(805 ILCS 5/7.10)
(from Ch. 32, par. 7.10)
Informal action by shareholders.
(a) Unless otherwise provided
in the articles of incorporation or Section 12.10 of this Act,
any action required by this Act to be taken at any annual or special meeting
of the shareholders of a corporation, or any other action which may be taken at a
meeting of the shareholders, may be taken without a meeting and without
a vote, if a consent in
writing, setting forth the action so taken, shall be signed (i) by the holders
shares having not less than the minimum number of votes that would be necessary
to authorize or take such action at a meeting at which all shares entitled
to vote thereon were present and voting or (ii) by all of the shareholders
entitled to vote with respect to the subject matter thereof.
If such consent is signed by less than all of the shareholders entitled
to vote, then such consent shall become effective only if at least 5 days
prior to the execution of the consent a notice in writing is delivered
to all the shareholders entitled to vote with respect to the subject matter
thereof and, after the effective date of the consent,
prompt notice of the taking of the corporation action
without a meeting
by less than unanimous written consent shall be delivered in
writing to those
shareholders who have not consented in writing.

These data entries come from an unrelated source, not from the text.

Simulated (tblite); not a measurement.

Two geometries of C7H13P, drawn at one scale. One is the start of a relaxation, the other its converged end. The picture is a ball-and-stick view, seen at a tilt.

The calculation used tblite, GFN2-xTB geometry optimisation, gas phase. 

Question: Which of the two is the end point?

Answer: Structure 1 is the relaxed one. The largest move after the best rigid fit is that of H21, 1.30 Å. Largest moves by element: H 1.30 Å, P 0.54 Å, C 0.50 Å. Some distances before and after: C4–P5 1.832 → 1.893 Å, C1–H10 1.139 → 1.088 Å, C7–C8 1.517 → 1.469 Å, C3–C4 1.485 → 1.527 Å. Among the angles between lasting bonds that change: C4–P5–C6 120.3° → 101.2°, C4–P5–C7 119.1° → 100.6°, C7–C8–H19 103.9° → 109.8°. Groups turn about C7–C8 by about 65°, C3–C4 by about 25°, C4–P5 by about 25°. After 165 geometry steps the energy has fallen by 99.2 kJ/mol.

(b) In the event that the action
which is consented to is such as would have required the filing of a certificate
under any other Section of this Act if such action had been voted on by
the shareholders at a meeting thereof, the certificate filed under such
other Section shall state, in lieu of any statement required by such Section
concerning any vote of shareholders, that written consent has been delivered
in accordance with the provisions of this Section and that written notice
has been delivered as provided in this Section.